All Data Collector status values show "Not Connected"
search cancel

All Data Collector status values show "Not Connected"

book

Article ID: 241492

calendar_today

Updated On:

Products

CA Performance Management Network Observability

Issue/Introduction

Would like to troubleshoot this to understand why some collectors go into this state after a bit. So far my resolution would be to bounce activemq. But doing this flushes any queued data. This is not desirable. How do we troubleshoot this issue to better understand "what" is wrong?

In Administration -> Monitored Items Management -> Data Collectors we see all three status values (Configuration Status, Polling Status and Status columns) with red "Not Connected" values.

In the System Status Data Collector section we see all three status values (Configuration Status, Polling Status and Status columns) with red "Not Connected" values.

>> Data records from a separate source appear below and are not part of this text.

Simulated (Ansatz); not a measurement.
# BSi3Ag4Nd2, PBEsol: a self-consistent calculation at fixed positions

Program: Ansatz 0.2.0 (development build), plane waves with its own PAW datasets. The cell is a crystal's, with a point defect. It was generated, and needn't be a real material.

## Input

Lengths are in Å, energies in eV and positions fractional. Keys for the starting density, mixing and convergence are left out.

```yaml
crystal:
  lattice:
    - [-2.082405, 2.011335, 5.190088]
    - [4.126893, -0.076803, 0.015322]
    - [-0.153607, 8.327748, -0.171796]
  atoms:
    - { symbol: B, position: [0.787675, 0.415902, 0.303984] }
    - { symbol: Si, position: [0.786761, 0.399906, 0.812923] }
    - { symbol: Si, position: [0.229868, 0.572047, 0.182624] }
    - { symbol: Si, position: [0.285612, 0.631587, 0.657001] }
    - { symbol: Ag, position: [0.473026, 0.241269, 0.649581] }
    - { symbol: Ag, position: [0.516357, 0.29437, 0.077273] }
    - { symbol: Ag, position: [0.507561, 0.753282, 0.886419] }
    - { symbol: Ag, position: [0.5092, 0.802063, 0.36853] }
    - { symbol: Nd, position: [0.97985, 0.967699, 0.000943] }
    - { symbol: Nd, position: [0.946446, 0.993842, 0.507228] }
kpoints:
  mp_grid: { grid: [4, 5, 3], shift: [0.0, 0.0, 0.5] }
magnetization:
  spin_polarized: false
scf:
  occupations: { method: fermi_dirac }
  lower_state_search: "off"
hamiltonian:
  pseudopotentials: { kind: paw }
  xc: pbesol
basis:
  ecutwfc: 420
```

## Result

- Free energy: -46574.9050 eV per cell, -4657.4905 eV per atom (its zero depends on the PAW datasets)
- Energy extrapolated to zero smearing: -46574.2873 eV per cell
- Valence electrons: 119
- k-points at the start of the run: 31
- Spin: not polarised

In the current Data Aggregator (default path shown) /opt/IMDataAggregator/broker/apache-activemq-<version>/data/activemq.log file we see these WARN messages. That will be one for each Data Collector impacted.

2024-11-08 15:54:54,014 | WARN  | Usage(default:memory:queue://DIP-poll.responses.irep-<DCM_ID>adc:memory) percentUsage=100%, usage=209739881, limit=209715200, percentUsageMinDelta=1%;Parent:Usage(default:memory) percentUsage=1%, usage=655311976, limit=37768868659, percentUsageMinDelta=1%: Usage Manager Memory Limit reached. Producer (ID:<DCM_ID>-3:16:1:1) stopped to prevent flooding queue://DIP-poll.responses.irep-<DCM_ID>adc. See http://activemq.apache.org/producer-flow-control.html for more info (blocking for: 24410s) | org.apache.activemq.broker.region.Queue | ActiveMQ Transport: tcp:///127.0.0.1:34148@61616

Environment

All supported DX NetOps Performance Management releases

Cause

Network connection problems between impacted Data Aggregator and Data Collector servers.

We have observed disconnects ranging from 1 to 3 minutes in duration can result in this behavior.

Resolution

In some instances it may be sufficient to simply stop and restart the AMQ service to resolve the issue.

  1. Confirm dcmd service is running with "systemctl status dcmd"
  2. Run "systemctl stop activemq"
  3. Run "systemctl status activemq"
  4. If it does not get restarted by the running dcmd service manually restart it with "systemctl start activemq".

If the issue is not resolved a clean dcmd restart will help. On the problem Data Collector(s) follow these steps:

  1. Stop the ActiveMQ service:
    • systemctl stop activemq
  2. Stop the dcmd service:
    • systemctl stop dcmd
  3. Navigate to the Scripts Directory (default path shown):
    • cd /opt/IMDataCollector/scripts
  4. Run this command to 'clean' the Data Collector:
    • ./dcmd clean
  5. Start the dcmd Service:
    • systemctl start dcmd
  6. Confirm both it, and the activemq service, were restarted and remain running:
    • systemctl status dcmd
    • systemctl status activemq

Additional Information

The "./dcmd clean" helps to clear out old data and configuration files. Upon dcmd restart it forces creation of a fresh data directory and ensures it the correct ownership settings for the install user.

The command ./dcmd clean performs several actions to accomplish this. This summarizes the steps the "./dcmd clean" takes.

  • Move Data to Backup:
    • The command moves existing data to a backup location named data.bak.
  • Remove Configuration File:
    • It removes the local-jms-broker.xml configuration file.
  • Create Data Directory:
    • The command creates a new data directory.
  • Change Ownership:
    • It changes the ownership of the new data directory to the install user.